From Olivia Biggs (Senior Editor, Pixl Parade, Find her on Twitter): Did you know that some books have actually been banned in America? That’s right! Even in the land of the free, parents and educators have been known to push popular books out of libraries and schools, some of which later became required reading. Even today, thousands of parents petition and challenge popular books for a variety of reasons, both reasonable and unreasonable. This infographic takes a deeper look at the most banned and challenged books of the past 5 years, and why they were challenged in the first place!
The recent library problem child is Thirteen Reasons Why by Jay Asher, which, due to the recent Netflix series inspiring instances of self-harm among young adults, met an uproar from parents in 2017, despite the fact that the book has been around for about ten years.
Another book upsetting parents is The Absolutely True Diary of a Part-Time Indian by Sherman Alexie, which discusses poverty, alcohol, violence, sexuality, and bullying. It’s a critical darling, wining numerous awards and high reviews, but that doesn’t stop parents from trying to pull it from shelves a decade after its release.
An increasing and uncomfortable number of books under attack have LGBTQ+ content, gender identity themes, and transgender characters. These themes might make parents uncomfortable, but their fairly necessary for making a younger generation of LGBTQ+ teens comfortable with themselves.
Don’t worry about banned books being uncomfortable. If you’re worried about recommending troublesome books for required reading, just look at top 10 most banned books of all time, which includes classics from 1984 to Of Mice and Men to The Great Gatsby – all known to be required reading for high school students!

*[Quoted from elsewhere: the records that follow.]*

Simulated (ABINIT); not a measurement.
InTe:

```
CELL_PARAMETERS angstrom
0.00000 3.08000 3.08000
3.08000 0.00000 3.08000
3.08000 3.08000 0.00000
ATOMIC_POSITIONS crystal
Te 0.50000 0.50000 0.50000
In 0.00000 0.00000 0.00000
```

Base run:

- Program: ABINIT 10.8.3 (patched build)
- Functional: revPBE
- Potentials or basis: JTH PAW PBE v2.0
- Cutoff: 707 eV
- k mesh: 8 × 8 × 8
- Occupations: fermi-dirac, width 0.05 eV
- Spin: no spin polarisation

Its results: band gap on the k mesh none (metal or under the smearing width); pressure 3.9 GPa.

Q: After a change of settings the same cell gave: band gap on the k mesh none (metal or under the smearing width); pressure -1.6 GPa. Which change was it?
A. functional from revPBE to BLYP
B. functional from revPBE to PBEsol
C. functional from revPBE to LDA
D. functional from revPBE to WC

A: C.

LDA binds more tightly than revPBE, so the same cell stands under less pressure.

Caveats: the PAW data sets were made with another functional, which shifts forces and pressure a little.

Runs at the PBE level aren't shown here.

Books expand our horizons, teach us how to think in different ways, and show us totally different perspectives, as they should. Banning books doesn’t allow people to experience new thoughts and ideas! Let’s all do better by allowing us to be more open to each other and not allowing books to be banned from libraries and schools.
Recently Popular Posts
- This is my Anti-Lexile, Anti-Reading Level Post.
- Top Books for Struggling/Reluctant Middle School Readers
- Novels with Science Content
- Harlem: A Poem by Walter Dean Myers
- Top Ten Tuesday: Our Favorite Pairings of YA Books…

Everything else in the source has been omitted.